METEOROLOGIST JEFF HABY

This writing focuses on trying to answer the question of which is more difficult to measure and forecast: rain or snow.

Rain measurement: Rain is fairly easy to measure and all rain basically has the same density, thus 0.5 measured at one station with the same type of device will be the same amount of water as 0.5 measured at another station.

Rain forecast: Rain can be easy or very difficult to forecast depending on the situation. It is more difficult to forecast the amount of rain at a point location if it is a convective rain event. One location may get 1.0 while another location nearly gets very little. This is one reason why the rain chance is typically expressed as a percentage that a point location will receive measureable precipitation.

Snow measurement: Snow can be more difficult to measure than rain and the density of snow in two different situations or even in two different locations in a forecast region can be vastly different. For example, 10 inches of snow in one event could melt down to 1 liquid while in another event 10 inches could melt down to 0.5. Also, the inches of snow measurement can vary significantly even within a few feet of each other due to drifting, compaction of the snow over time, places of wind favored deposits, snow blowing off elevated surface to the ground, and the surface on which the snow accumulates. Measuring at several places in an open area will help minimize this measurement problem.

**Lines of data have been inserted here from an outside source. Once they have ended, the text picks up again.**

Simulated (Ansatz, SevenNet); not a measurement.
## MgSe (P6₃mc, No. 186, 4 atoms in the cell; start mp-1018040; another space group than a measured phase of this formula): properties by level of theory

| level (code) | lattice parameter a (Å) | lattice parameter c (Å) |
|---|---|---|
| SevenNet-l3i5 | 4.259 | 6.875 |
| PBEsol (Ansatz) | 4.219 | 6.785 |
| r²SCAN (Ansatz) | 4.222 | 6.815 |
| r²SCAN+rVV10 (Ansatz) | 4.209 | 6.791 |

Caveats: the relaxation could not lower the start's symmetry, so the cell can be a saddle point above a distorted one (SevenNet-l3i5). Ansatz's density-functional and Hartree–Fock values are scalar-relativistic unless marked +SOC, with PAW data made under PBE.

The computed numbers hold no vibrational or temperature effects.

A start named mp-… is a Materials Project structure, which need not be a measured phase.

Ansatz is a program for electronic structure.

Snow forecast: Just like rain, snow amounts can vary dramatically over the forecast area depending on the temperature profile, the density of the snow, elevation, the intensity of the snow and other factors. Typically a range of expected snow amounts at a location will be given rather than trying to forecast an exact inch total due to the variation in accumulation that typically occurs across the forecast area. In a snow forecast situation, the forecaster also has to determine if the precipitation will be all snow or a wintry mix and also the forecaster has to determine the form of precipitation when the precipitation event has the highest intensity. For example, 80% of the precipitation in an event falling as snow and 20% as rain can produce more snow than 80% of the precipitation falling as rain and 20% falling as snow.

The snow measurement and snow forecast will often be more difficult than the rain measurement and rain forecast due to the extra factors that have to be taken into consideration.